The goal of President Biden’s State of the Union Address Tuesday: reset his presidency after one of the worst inaugural years in American history. Mission unaccomplished.
How bad was 2021? Biden’s omissions in the State of the Union were telling. He didn’t mention last summer’s catastrophic Afghanistan withdrawal. Dr. Anthony Fauci didn’t come up. The phrase “Build Back Better” never crossed Biden’s lips. Instead, he talked about “building a better America”—subtle, I know. Biden focused on Russia’s invasion of Ukraine, his two legislative successes, and a host of proposals that have little chance of passing a closely divided Congress in an election year.
The two major bills he signed into law are no trifle. The $2 trillion American Rescue Plan was a massive expansion of government that many economists believe helped fuel the inflation ripping through America’s economy. The $1 trillion Bipartisan Infrastructure Law was a rare example of both parties reaching a compromise on an issue several presidents have tried to resolve. Importantly, the success of the infrastructure plan undermined legislative support for the $4 trillion Build Back Better law, which Senator Joe Manchin (D., W.Va.) pronounced dead last December.
Not that you could tell Build Back Better is dead from Biden’s speech. He repeated the same proposals he’s been talking about all year, without the “Build Back Better” branding. Biden’s plan is no more likely to pass this year than last. This lengthy portion of his speech was directed to his Democratic base. Stands to reason. It’s all he has left.

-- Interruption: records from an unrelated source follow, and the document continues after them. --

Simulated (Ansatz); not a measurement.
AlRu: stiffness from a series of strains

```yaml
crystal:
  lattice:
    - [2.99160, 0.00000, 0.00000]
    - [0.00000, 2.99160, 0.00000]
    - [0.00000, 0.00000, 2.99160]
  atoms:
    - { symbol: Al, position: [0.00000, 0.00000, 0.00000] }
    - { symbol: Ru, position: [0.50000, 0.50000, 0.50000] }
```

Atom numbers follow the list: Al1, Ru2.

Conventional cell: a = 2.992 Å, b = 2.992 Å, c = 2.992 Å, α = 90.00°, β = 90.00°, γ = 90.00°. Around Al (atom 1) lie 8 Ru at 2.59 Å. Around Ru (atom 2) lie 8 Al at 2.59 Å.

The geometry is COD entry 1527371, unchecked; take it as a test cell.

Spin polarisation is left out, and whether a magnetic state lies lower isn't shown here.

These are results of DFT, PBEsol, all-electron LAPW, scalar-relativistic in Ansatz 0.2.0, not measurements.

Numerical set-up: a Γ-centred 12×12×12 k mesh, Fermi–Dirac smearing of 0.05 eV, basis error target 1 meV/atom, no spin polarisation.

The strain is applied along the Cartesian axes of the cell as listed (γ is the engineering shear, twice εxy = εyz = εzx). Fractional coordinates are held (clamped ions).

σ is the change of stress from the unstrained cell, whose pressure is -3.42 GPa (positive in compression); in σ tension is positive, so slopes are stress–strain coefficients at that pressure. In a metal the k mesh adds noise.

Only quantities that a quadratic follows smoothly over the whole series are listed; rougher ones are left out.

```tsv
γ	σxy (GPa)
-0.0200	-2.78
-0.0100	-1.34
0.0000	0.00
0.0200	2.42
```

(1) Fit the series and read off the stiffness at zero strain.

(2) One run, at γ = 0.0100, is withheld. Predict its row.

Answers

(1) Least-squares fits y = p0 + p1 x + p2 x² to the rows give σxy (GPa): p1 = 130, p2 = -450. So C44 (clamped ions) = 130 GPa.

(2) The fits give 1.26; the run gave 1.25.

That base won’t be enough to salvage Biden’s dismal job approval rating, however. Nor will it rescue the Democrats from the shellacking awaiting them in November. With the exception of masks and returning federal workers to office buildings, Biden gave no sign of changing course on his liberal agenda.
Russia’s invasion of Ukraine is a historical turning point. The moment demands a serious reevaluation of current energy policy, of defense spending levels, of strategic weaponry and arms control. Biden gave no indication that he is ready to engage in such thinking. But he gave every sign that his biggest worry is losing more soft-Democratic voters who dislike his style of leadership and are unhappy at inflation and the direction of the country.
More evidence that Biden is aware of his predicament was his mention of the crisis at the southern border. “We need to secure the border and fix the immigration system,” Biden said to a bipartisan round of applause. Then he went on to outline policies that will do little to stop the flow of illegal immigration and an immigration reform that won’t pass Congress during his term.
The entire speech had this dream-like quality: Biden outlined an agenda that a popular president with substantial majorities in Congress would have a hard time passing into law, while Biden is an unpopular president with the narrowest congressional majorities in a century. He began and ended with gestures toward national unity, by invoking Ukraine and the danger of Russia at the outset and ending with calls to address the opiate crisis and help veterans. The bulk of the speech was a Democratic wishlist divorced from political and electoral reality.
If Biden wants to turn his presidency around, conditions in the country and the world need to change. For that to happen, though, Biden must reorient his agenda. The State of the Union demonstrated that Biden has no interest in doing so. Maybe November will change his mind.